A few weeks ago, Instagram updated its TOS, then beat a quick retreat and issued a semi-apology. Oh, and in case you missed it, Instagram is now owned by Facebook.

There seems to be a formula for this kind of mess. Someone creates an app that connects people. The app is well-designed, easy to use, and fun. The app takes off and draws hundreds of millions of users. Then its creators sell it off for an absurdly high price.

The new owners start to figure out how to make some money off the shiny new acquisition. These efforts are of course tied to selling access to users, i.e., advertising. The advertising is based upon content the users provide.

In Instagram’s case, the content is photographs, and not much else. So access to the people who provide them obviously has value. But what of the photos themselves? How to monetize those?

Meet the New TOS

Instagram’s new owners called in their savvy laywers to change the Instagram Terms of Service to allow the owners to advertise using the photos users provide. The lawyers dutifully drafted new TOS language that allows for all kinds of entrepreneurial “innovation” (in other words, allowing any use the owners can think up). The new TOS included this:

Some or all of the Service may be supported by advertising revenue. To help us deliver interesting paid or sponsored content or promotions, you agree that a business or other entity may pay us to display your username, likeness, photos (along with any associated metadata), and/or actions you take, in connection with paid or sponsored content or promotions, without any compensation to you.

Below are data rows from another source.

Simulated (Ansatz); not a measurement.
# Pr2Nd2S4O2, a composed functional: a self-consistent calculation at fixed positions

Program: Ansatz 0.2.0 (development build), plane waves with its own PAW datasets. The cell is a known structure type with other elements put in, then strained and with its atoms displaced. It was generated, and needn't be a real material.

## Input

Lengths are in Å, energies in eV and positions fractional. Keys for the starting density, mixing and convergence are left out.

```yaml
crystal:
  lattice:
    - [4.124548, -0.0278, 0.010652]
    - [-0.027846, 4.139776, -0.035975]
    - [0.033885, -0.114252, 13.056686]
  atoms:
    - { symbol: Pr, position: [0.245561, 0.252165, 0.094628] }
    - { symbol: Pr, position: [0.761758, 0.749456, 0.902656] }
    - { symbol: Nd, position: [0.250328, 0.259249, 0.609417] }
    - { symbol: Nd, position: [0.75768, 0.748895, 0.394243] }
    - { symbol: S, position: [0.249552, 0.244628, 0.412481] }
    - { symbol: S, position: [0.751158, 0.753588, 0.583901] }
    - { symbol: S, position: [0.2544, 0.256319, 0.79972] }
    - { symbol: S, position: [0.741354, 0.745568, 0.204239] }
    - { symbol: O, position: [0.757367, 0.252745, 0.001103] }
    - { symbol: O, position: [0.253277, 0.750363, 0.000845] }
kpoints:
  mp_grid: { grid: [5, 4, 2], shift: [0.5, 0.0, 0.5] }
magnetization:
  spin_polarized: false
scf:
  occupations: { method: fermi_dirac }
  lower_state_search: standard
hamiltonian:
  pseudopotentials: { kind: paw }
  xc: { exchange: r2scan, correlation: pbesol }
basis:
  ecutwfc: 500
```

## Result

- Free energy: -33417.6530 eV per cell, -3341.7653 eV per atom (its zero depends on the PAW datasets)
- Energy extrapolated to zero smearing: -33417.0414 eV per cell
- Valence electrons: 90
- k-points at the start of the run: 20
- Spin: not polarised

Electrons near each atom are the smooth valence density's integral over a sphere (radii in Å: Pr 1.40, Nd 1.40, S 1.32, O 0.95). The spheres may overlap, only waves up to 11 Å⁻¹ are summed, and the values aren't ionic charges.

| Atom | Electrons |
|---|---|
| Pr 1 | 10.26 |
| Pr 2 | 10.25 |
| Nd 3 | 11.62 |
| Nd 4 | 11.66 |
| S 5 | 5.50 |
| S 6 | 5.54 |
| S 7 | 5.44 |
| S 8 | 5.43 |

Within hours, somebody who makes a living keeping an eye on the internet (or is just geeked-out about this stuff) read the new TOS and spread the news that it appears that Instagram now owns your photos and can do whatever the hell it wants with them and pay you nothing. Massive blowback occured within just a few days, and Instagram dumped the new TOS, reposted the old TOS and, I imagine, fired its savvy lawyers and hired a bunch of savvier ones. As so often happens, a clever person provided a funny but also very useful explanation of what the new old TOS really means to users. The key section of the new TOS is now:

Some of the Service is supported by advertising revenue and may display advertisements and promotions, and you hereby agree that Instagram may place such advertising and promotions on the Service or on, about, or in conjunction with your Content. The manner, mode and extent of such advertising and promotions are subject to change without specific notice to you.

Same as the old TOS

And, up went the “apology” about the change and the retreat. It included this:

Going forward, rather than obtain permission from you to introduce possible advertising products we have not yet developed, we are going to take the time to complete our plans, and then come back to our users and explain how we would like for our advertising business to work.

You also had deep concerns about whether under our new terms, Instagram had any plans to sell your content. I want to be really clear: Instagram has no intention of selling your photos, and we never did. We don’t own your photos – you do.

User TOS nullification

Which sounds reassuring, until one realizes that Instagram would not sell that adorable photo of your beloved dog Fido to a dog food company for ten thousand bucks and leave you in the grocery store looking at Fido on a bag of dog food without a penny in your pocket to buy Fido the dog food. Even if the new-and-improved TOS would have allowed for that, doing so would have hurt Instagram’s relationship with its users so much that those cute dog photos would start showing up on Flickr, or whatever the next big dog-photo-sharing app turns out to be.

Won’t get fooled again?

This is legal realism in action—people making the law by deciding where they put their dog pictures. It used to be called “voting with your feet.” In this instance, Facebook, giant corporation, sets out to try to make money by exploiting the content its users provide. Individual users get angry, and threaten to stop providing content. Giant corporation backs down. And those carefully-drafted legal documents turn out to not really mean much after all.